Even after we broke up nine years later (2004) and I started another relationship in 2009, I still fought the food demons.
While there have been temporary bulimic lapses, I’m eating healthier and keeping the food down.
FINALLY, THE CAREER HAPPENED!
It was also during my first residency in Chicago that my television news career finally took off in the spring of 1996. (Spoiler alert: I left Chicago that summer and moved back a second time from 2002-2004).
That first job was as a part-time reporter at a PBS station in Merrillville, Indiana, about 50 miles from Chicago, for $5 an hour.
I was only there for about six weeks — just long enough to do a few stories to update my resume tape (with an old 1989 weathercast).

And, here’s a connection to Central Illinois before I moved here in 2020: My 1996 news director in Merrillville, Dave Benton, moved to Champaign in 2005 where he anchored news until his death in 2015.
My first real network-affiliated television weather job was in Rhinelander, Wisconsin, in the summer of 1996. From there, jobs in Texas, Ohio, Maryland, Illinois, Florida, and Minnesota followed!

This is from the Mansfield, Ohio, station, on May 4, 2000, covering the 30th anniversary of the Kent State Massacre.
SUMMING IT UP
My career has given me the opportunity to live in many places and leave when I wanted to try something new.
I stayed in Chicago for almost two years the first time before moving to Rhinelander to start my career.

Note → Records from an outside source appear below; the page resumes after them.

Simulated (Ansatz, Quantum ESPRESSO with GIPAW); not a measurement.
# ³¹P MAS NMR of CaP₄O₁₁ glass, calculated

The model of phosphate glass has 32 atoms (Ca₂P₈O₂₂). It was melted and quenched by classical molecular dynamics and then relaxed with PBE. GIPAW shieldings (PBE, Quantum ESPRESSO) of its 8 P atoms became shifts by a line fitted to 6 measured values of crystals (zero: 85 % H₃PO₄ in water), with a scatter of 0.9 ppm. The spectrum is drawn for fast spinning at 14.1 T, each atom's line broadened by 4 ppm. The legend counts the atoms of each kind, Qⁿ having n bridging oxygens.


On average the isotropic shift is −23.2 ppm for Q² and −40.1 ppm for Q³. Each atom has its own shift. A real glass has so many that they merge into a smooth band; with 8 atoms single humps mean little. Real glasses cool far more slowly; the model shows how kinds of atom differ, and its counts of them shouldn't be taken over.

It was an interesting two years — bartending at Charlie’s, meeting a psycho that tried to kill me several times, and then falling in love.
And, speaking of that country bar, it was there that I discovered an unknown Canadian singer and the song, “What Made You Say That”.
That popular Charlie’s song only made it to #55 on the country chart in the U.S. But, I loved the self-titled album it was from.
And, in 1995, America, Canada and the world would discover Shania Twain with her follow-up blockbuster, “The Woman in Me”!
THANK YOU ARMISTEAD & MARY ANN (LAURA LINNEY)

Armistead Maupin, thank you for giving this small-town Kentucky boy the motivation and the courage to move to Chicago just three months shy of my 30th birthday, just as you allowed Mary Ann Singleton to leave Cleveland, Ohio, for San Francisco.
And, just like Mary Ann’s career as a television personality, I fulfilled my dream of becoming a television newscaster and meteorologist!
And, by the way, Steve, Dennis and I are still friends across the miles. I got to see them last month in Clarksville, Tennessee.

THAT’S IT
With all the craziness in the world, make it the best in your little part of it!